Caution sees slow ordering but growers forecast a late surge

Growers at trade show predict upturn in business but warn of possible shortages ahead too.

Growers at the GroSouth trade show earlier this month (7 November) reported that business is slow as continuing caution among customers leads to later ordering.

But despite the low orders at the moment, many growers are confident that business will improve, predicting a late surge. But some warned that the industry will take longer to recover, with little improvement until 2014.

"It's slow and people are ordering less," said Botany Bay sales and product development manager Tim Johns. "Also, people are trying to squeeze their suppliers more. I think it will turn out to be a steady season, like last year, because people have to make a profit in the spring."

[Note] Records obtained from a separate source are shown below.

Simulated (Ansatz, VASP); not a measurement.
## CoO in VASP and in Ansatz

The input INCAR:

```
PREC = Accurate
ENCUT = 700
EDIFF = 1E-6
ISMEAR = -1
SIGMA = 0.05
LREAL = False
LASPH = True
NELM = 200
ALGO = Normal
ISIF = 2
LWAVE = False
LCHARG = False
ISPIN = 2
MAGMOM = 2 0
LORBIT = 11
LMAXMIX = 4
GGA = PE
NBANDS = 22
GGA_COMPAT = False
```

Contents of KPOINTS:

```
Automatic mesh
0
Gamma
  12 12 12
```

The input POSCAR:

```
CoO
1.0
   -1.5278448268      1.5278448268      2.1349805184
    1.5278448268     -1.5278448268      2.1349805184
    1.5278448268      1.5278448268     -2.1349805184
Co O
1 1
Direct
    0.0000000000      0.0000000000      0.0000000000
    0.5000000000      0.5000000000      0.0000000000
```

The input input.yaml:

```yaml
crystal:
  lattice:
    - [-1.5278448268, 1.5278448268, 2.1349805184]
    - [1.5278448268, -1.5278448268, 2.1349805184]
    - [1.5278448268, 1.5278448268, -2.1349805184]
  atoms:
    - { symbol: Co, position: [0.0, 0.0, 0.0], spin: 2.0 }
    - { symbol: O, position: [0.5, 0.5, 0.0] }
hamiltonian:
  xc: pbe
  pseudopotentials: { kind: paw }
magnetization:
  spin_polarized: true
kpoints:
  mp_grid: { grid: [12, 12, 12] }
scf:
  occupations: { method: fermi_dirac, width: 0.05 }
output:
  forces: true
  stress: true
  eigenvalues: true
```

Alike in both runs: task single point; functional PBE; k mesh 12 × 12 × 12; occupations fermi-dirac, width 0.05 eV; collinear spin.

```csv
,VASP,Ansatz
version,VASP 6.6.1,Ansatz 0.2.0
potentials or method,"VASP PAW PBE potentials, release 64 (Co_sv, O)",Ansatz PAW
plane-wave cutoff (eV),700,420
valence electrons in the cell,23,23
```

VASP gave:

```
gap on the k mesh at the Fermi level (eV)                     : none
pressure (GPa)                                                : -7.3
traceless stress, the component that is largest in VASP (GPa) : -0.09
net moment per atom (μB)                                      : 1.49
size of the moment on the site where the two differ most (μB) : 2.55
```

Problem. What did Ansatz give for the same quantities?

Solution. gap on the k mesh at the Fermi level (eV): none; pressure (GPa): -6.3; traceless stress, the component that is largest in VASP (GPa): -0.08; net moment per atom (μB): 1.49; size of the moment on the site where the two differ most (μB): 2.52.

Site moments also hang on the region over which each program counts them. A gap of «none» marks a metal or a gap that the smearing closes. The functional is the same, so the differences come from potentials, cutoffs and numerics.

He added: "People are booking up to week 16 but not wanting to commit afterwards, so we are not doing much in the later weeks at the moment. There might be a bit of a shortage, which might not be a bad thing."

Syngenta area sales manager Pete Gillman said: "We need to encourage confidence. People are ordering later, which is not surprising with the year we've had, but they will need plants. When people want to buy them they will have to be there. We can't produce them at the last minute. There will be a rush."

However, some growers predicted it would not be until 2014 before sales fully recover. Peter Eastwood Plants owner Peter Eastwood said: "We are doing less for next year. We are trying not to build up stuff that's going to end in a heap. I don't think it will take off again next year. There is the effect of this year's weather and the economy is worse than many people are saying.

"Also, impatiens downy mildew has harmed the market. If people planted them and they failed, they might not do anything. People are short of time - they are having to work harder. We did have the jubilee and the Olympics, and we won't have those factors next year."

Blue Ribbon Plants sales manager Philip Sanders said the conditions this year are having positive effects on how buyers are behaving. "We are not getting people trying to knock down prices for a change," he added.

"People are not discount hunting. They are looking at the quality of the plants more. It's showing a trend to it not just being about low prices. It's about quality."

Suppliers report tough market conditions but say next year is looking better

Graham Meadowcroft, owner, Brockhill Nurseries - "It's tough. We always have stock lined up for September and this year it hasn't gone. It should be good next year. The local orders are still coming in. Further afield things aren't selling but there will be gaps by February and they will need to fill them."

Jim McAlpine, managing director, Fargro - "Next year could be a good one for the industry. Growers have been cautious but if the weather is with them they could do very well. For Fargro, this year has been a good year and we are looking forward to a better year in 2013."

David Spray, owner, Pentland Plants - "Next year is going well and it should be fine. People are coming back with orders. We are well up on last year already and we have got some new customers."